In Memory

John Watterson

Age 83, John Sayle Watterson, III. died Thursday, March 16, 2023 in Charlottesville, Virginia.

Born in Cleveland, Ohio on November 5, 1939 (Guy Fawkes Day in the UK), he was the son of John S. Watterson, Jr., and Emily Timberlake Watterson. He is survived by his wife, Yvonne Guy Watterson of Charlottesville; twin daughters, Martha and Emily Watterson; brother, Stuart of Charlottesville; and granddaughters, Jane, Charlotte and Sydney. A brother, Wayt Timberlake (Tim) Watterson, died in 2018.

After graduating from University School in Shaker Heights, Ohio, he received his BA from the University of Virginia in 1962, an MA from Western Reserve University in 1967 and a Ph.D. from Northwestern University in 1970, all in history. He was a member of the faculty of the University of South Dakota from 1970 to 1983. After working in Chicago, he taught history and government for University of Maryland University College from 1987 to 1991 on military bases in Korea, Germany, and Spain. Returning to Charlottesville in 1991, he taught courses, primarily in the History of Sport at Virginia Commonwealth University and James Madison University. Although trained in Early American History, he developed a second specialty in sports history, notably the history of college football. He was the author of Thomas Burke, Restless Revolutionary, College Football, History, Spectacle, Controversy, and The Games Presidents Play as well as numerous articles.

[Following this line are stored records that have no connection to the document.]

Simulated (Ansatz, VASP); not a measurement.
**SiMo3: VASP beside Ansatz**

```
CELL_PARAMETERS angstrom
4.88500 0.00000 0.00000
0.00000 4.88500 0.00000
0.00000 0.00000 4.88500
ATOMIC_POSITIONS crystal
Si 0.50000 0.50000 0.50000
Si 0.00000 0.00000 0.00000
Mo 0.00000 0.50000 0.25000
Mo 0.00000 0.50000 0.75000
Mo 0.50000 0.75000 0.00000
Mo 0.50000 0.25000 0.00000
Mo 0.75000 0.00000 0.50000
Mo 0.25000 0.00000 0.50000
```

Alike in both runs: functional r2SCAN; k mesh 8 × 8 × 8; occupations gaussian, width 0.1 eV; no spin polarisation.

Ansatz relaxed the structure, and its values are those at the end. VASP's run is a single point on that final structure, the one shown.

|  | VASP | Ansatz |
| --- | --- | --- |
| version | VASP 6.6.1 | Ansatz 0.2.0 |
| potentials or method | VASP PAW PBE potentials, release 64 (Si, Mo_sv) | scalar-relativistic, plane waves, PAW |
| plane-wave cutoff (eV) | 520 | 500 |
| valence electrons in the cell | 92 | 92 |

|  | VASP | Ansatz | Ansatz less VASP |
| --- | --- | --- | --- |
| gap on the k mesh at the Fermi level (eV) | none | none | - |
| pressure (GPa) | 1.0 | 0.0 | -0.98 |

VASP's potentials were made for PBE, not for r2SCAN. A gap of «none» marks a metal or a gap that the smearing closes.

In the 1990s, he also worked in real estate for Kirtley Watterson Realtors and St. John Properties. He also was executive director of The Watterson Foundation and began a support group in Charlottesville for those afflicted with Essential Tremor, a neurological disorder from which he suffered much of his life. He was a member of The Beacon Club, North American Society of Sport History, Farmington Country Club, the Guild of Episcopal Scholars, and Christ Episcopal Church, Charlottesville, and what the members simply call "The Book Club."

John liked to play tennis, pickleball, and, as he put it, "at golf." On Mondays, he enjoyed playing with the Seniors at Meadow Creek Golf Course and for many years at Farmington Country Club. Though he had many criticisms of college football, he attended UVa games regularly, both as a student and later in the 1990s and 2000s. To those who complained about Virginia football, he liked to recall that he was a student at UVa when the teams lost twenty-eight straight and lived in Evanston, IL, when Northwestern set a national record with thirty-four consecutive losses.

The funeral services will be held on Wednesday, March 29, 2023 at 3:00 p.m. at Christ Episcopal Church. Those who wish are encouraged to contribute to the International Essential Tremor Foundation (IETF) in Lenaxa, KS or to Christ Episcopal Church.